ORA-04091: table SCMA.XX is mutating, trigger/function may not see it

Rachcha picture Rachcha · Nov 12, 2013 · Viewed 7.6k times · Source

I have two tables- XX and YY with their triggers calling each other in case of an update.

The trigger on XX goes like this:

CREATE OR REPLACE TRIGGER SCMA.XX_RBIU
 BEFORE INSERT OR UPDATE
 ON SCMA.XX  FOR EACH ROW

-- PL/SQL BLOCK
BEGIN
    IF UPDATING THEN
            -- Only update the YY row if the branch id has 
            -- been modified on the XX row
            IF :NEW.BRANCH_ID <> :OLD.BRANCH_ID THEN 
                UPDATE YY TP
                SET TP.BRANCH_ID = :NEW.BRANCH_ID
                WHERE TP.XX_ID = :NEW.XX_ID;
            END IF;
    END IF;

    ...
    ... -- Other PL/SQL statements that do some necessary
    ... -- computation and do not use any SQL.
    ...
END;
/

And the trigger on YY goes like this:

CREATE OR REPLACE TRIGGER SCMA.YY_RBIU
BEFORE INSERT OR UPDATE
ON SCMA.YY
REFERENCING NEW AS NEW OLD AS OLD
FOR EACH ROW
DECLARE

v_xx_type     xx.xx_type_code%TYPE;

BEGIN

 select x.xx_type_code
    into v_xx_type
    from XX x
    where x.xx_id = :new.xx_id;

    ...
    ... -- Other PL/SQL statements that do some necessary
    ... -- computation and do not use any SQL.
    ...
END;
/

I know that the SELECT statement in the trigger YY_RBIU is giving this error. How can I code my triggers in order to avoid it?

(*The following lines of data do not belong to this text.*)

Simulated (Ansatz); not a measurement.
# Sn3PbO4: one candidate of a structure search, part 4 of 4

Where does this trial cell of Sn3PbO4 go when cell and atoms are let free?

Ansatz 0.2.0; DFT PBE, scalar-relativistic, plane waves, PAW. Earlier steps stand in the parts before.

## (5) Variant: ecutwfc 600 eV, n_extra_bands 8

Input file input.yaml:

I tried to wrap the SELECT statement in YY_RBIU inside an IF INSERTING THEN block but this does not run for any updates. How can I skip this SELECT statement if update is being called from trigger XX_RBIU?

I also tried putting PRAGMA AUTONOMOUS_TRANSACTION in XX_RBIU but it is resulting into a deadlock.

I also tried referring to this, this, this and this but couldn't get a solution.

Any help is much appreciated.

Answer

Sodved picture Sodved · Nov 12, 2013

One of a few reasons I avoid triggers. Basically you need to come up with a neater solution which does not have the circular trigger issues. One could be also adding the:

IF :NEW.BRANCH_ID <> :OLD.BRANCH_ID

To the YY trigger as well. But that may mean your trigger misses some genuine updates.

A hacky solution which will work is to have a new YY_flag table:

YY_FLAG
xx_id    (Primary Key)

Then in your XX trigger:

INSERT INTO yy_flag VALUES( :new.xx_id );
UPDATE YY ...
DELETE FROM yy_flag WHERE xx_id = :new.xx_id;

And in your YY trigger:

BEGIN
    SELECT count(1) INTO is_trigger FROM yy_flag WHERE  xx_id = :new.xx_id;
    IF is_trigger = 0 THEN
         SELECT FROM XX
         ...

So basically the yy_flag table will only contain a record for a given xx_id is executing a trigger. And the object is to never commit a row to the yy_flag table and oracle's normal locking should take care of all concurrency stuff.

As I said, this is very hacky, but should work if you cannot redesign your solution for whatever reason.